The sitcom is back. Who could've predicted it?

by Brian McKim & Traci Skene on March 10th, 2009

We could have. For the past three or four years, we’ve been predicting it.

Back on February 26, we tweeted the following:

If the sitcom is dead, then how does one explain 30 Rock? Or Big Bang Theory? Or Scrubs? Or Family Guy? Or Life (if we want to stretch)?

Now Josef Adalian, in a TVWeek article dated March 8, writes this:

While many in the industry have been wringing their hands (and flapping their jaws) about the supposed death of the sitcom, the network that introduced Americans to half-hour comedy through I Love Lucy has once again asserted its dominance over the genre. From both a cultural and commercial perspective, no other network—including former comedy champ NBC—comes close in the genre to matching CBS’s Monday night lineup of laughs.[…]
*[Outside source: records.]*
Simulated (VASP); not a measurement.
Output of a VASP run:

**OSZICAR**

CBS executives, however, say it’s hard to pinpoint a specific formula beyond simply “make funny shows.”

“We don’t approach our development [saying], ‘Let’s do this kind of show or that kind of show,'” said Wendi Trilling, who has overseen comedy development for CBS since 2000. “We really approach it from … which scripts work the best, and then which pilots are the best.”

So while most of its rivals have spent the past decade focusing their energies on indulging the creative whims of writers in love with the notion of comedies that resemble feature films—so-called single-camera half-hours—CBS has kept pumping out sitcoms that are filmed in front of a live studio audience.

Or producers in love with the notion of “unscripted” comedies! As we ranted on August 15, 2007, after reading some twaddle about improvised scripts by Larry Carroll on MTV.com:

Pay special attention to the word “greenlit.” Folks are telling the suits that the projects are “largely improvised” or “totally unscripted” because, apparently, the suits are all hot and bothered by the idea and are all too willing to say yes to such projects. (And all too willing to be a part of “a revolution that favors awkward silences instead of traditional “setup, punch line” comedy.”)

You weren’t aware that there was such a revolution going on? Where have you been for the past half-decade? (That’s how long it’s been going on, according to Larry Carroll, the author of the piece. An entire half-decade! That’s a looooong time!)

And, from March 1, 2006, comes our tirade on the hype surrounding Fox’s ill-fated Free Ride:

The sitcom, don’t you know, is dead.

The truly funny sitcoms– the ones that will carry us into the next Golden Era of Television– won’t need writers. Brave souls like Rob Roy Thomas will re-invent the form and skilled actors will merely improv their way into the Television Hall of Fame. No writers need apply. (Those pesky writers were getting in the way!)

Why do they insist on this fantasy? What is so utterly horrifying to these nitwits about taking an idea for a sitcom, hiring accomplished writers to concoct truly humorous situations and dialogue, then hiring talented actors with a flair for comedy? Why all these wistful daydreams about a world in which we don’t need writers, the actors are all triple threats and the genre that brought us The Honeymooners, Mary Tyler Moore and Seinfeld is a flawed model tossed unceremoniously on the scrapheap of television history?

Oh, sure, even a blind squirrel finds a nut once in a while. So, if we squawked long enough and often enough, we would eventually be vindicated. But in the TV biz, it takes forever to turn the ship around, so squawking for three or four years isn’t so psychotic in the grand scheme of things.

Anyway, the take-away from all this is that “Fat Guy/Hot Wife” (industry shorthand for typical sitcoms that follow a tried and true formula) is not dead. And this is good for comedians– no better person to build a traditional sitcom around than someone who knows how to utter a punchline and has the timing to deal with a live (studio) audience. (And if, while producing said sitcoms, they actually use a fat guy or two, it’s time for all the comics in NY and LA to cancel their gym memberships!)